I’m not going to comment on President Obama’s decision about illegal immigration. Enough people have commented that I don’t need to. Plus I’d be late. I would, however, like to comment on the comments; i.e., I would like to comment on one of the examples that some people have used as a precedent for President Obama’s action: The Emancipation Proclamation.
Let me quote from an article by Bruce Ackerman, a professor at Yale Law School:
“Before Lincoln issued his pronouncement in September 1862, congressional majorities had expressly affirmed that the war effort only aimed ‘to preserve the Union’ without ‘overthrowing … established institutions’ in the rebel states. The proclamation was an act of executive unilateralism, and as Obama has done in his order, Lincoln limited its scope in recognition of this fact. As a result, both proclamations serve only to initiate, rather than preempt, further democratic debate and decision. …

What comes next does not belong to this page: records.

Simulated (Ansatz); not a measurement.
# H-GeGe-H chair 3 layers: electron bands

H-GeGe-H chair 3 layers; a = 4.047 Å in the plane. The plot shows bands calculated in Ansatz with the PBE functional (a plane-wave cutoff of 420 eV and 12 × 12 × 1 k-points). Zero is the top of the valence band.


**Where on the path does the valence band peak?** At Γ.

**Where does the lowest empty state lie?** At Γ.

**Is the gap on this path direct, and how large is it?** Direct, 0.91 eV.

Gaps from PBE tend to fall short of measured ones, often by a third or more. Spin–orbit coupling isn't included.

Particulars in Obama's proclamation may well be changed by Americans over time. But like Lincoln's, its provisional and limited character will have a democracy-forcing effect — spurring officials and citizens to more actively engage in a constitutional dialogue.”
But beyond that, the more important thing is that what President Obama did can’t be compared to the Emancipation Proclamation. People talk about polarization, and how divided we are, but we aren’t at war. We haven’t killed tens of thousands of our countrymen (as at the time of the Emancipation Proclamation). We don’t have eleven (or thirteen) states trying to start a country.
As Professor Ackerman says, President Lincoln was acting out of “military necessity” in a civil war. People in favor of comprehensive immigration reform (as opposed to piece-by-piece legislation) may be frustrated, but that doesn’t count as military necessity. Measures Abraham Lincoln took as a military necessity to “preserve, protect and defend the Constitution of the United States” are not precedents for action in political disputes between people who don’t like to, or don’t want to, negotiate with each other.